Another interesting story is regarding the British 6th Airborne Division.  It was not until I got to the 82nd that I encountered a very small handful of legit WW2 veterans still on active duty amongst whom was my battalion Sergeant Major Harry S. Tompkins (no relation) but in the Army we used to call the First Sergeant or the Battalion Sergeant Major TOP, an affectionate name for TOP KICK or senior most enlisted man.   I used to call the Sergeant Major POP. He never corrected me and would just smile at me. It was on Harry Tompkins that I saw for the first time a pair of Master Jump wings with 4 stars. The 4 stars were for his 4 combat jumps in WW2, that included Sicily, Salerno, Normandy (St. Mere Eglise), and Nijmegan (Holland.)  I engaged him in a conversation about WW2 and in particular I asked about the British 6th Airborne Division. In the US Army our maximum height for jumping was 20,000 feet and the only way you could go above 20,000 feet was to balloon jump. Of course the US Army does not permit balloon jumping however every year that I was in the 82nd two men from every unit were allowed to go to England to get their British Paratrooper Wings and to balloon jump with the British 6th Airborne perhaps the most notorious allied unit to ever hit France. According to POP you could always tell a British 6th trooper because he usually had no front teeth or was missing an ear. Amazed I inquired to find out that while US troops would exit C-47 aircraft via the two rear doors the British 6th would exit via an escape hatch in the floor near the tail of the aircraft. Most of whom would either knock out their front teeth or catch their ear on the hatch on the way out. POP said they were the craziest bastards he ever fought along side of.

Saturday, November 10, 2018

Private Leo Major of the 3rd Canadian Infantry Division. The bravest Montrealer.

I would like to introduce the bravest Montrealer that I have read about. Born in America to French Canadian parents but grew up in Montreal from age 1.

Private Leo Major of the 3rd Canadian Infantry Division. On D-Day he captured a German armoured half-track by himself. A few days later, he tangled with SS troops and killed four even though, during the fight, a phosphorus grenade blinded him in his left eye. He refused to be evacuated.

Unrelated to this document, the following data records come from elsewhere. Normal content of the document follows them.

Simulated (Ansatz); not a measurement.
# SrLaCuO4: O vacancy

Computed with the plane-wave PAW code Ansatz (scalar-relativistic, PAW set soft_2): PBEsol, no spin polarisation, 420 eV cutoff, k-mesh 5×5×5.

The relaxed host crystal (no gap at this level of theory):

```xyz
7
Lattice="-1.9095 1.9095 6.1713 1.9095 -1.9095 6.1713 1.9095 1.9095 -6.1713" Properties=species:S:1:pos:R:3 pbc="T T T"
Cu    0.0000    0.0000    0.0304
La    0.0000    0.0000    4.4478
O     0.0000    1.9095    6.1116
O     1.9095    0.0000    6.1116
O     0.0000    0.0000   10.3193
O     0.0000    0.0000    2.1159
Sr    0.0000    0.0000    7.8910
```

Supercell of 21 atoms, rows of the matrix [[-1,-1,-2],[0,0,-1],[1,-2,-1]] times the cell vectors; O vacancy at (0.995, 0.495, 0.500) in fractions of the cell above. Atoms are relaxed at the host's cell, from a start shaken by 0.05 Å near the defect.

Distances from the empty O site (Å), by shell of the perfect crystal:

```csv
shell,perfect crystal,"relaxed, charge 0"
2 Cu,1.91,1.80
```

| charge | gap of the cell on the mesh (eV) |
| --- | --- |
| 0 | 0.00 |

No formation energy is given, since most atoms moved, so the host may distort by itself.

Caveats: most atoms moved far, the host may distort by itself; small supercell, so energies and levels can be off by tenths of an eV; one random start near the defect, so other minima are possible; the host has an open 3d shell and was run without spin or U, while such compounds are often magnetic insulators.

In late Autumn of 1944, as the Canadians advanced toward Antwerp, Belgium, Private Major encountered two Germans, killing one and capturing the other. Instead of returning with his prisoner, the lone Major forced the soldier to take him to to his commanding officer. In the ensuing firefight, he killed three more before the garrison of roughly 100 surrendered. As he escorted them back to Allied lines, SS troops spotted the prisoners, hands on heads, and began firing on their own troops. Major respected regular German Army soldiers as fellow combatants, but after seeing the SS kill several of their own men, he would in future give no quarter when it came to members of the SS. Major kept his prisoners moving and by the time they were safely behind Canadian lines, he had by himself, captured and delivered 93 German soldiers.

By April 13, 1945, the 3rd Canadian Division had approached the Dutch city of Zwolle from the south and needed to determine the extent and location of the occupying German forces. Private Major and his friend Corporal Arsenault volunteered to scout the enemy positions, contact Dutch resistance and return before 6:00 am when the division's artillery would start shelling the city. The two slipped into the city's outskirts after dark, but had already decided to try to save the city from being destroyed. Unfortunately, Arsenault soon ran afoul of an enemy machine gun emplacement and was killed. Enraged, Major picked up his friend's weapon and killed two of the crew while the rest ran off. He helped himself to a third submachine gun, plenty of ammunition and filled a bag with grenades before heading further into the city.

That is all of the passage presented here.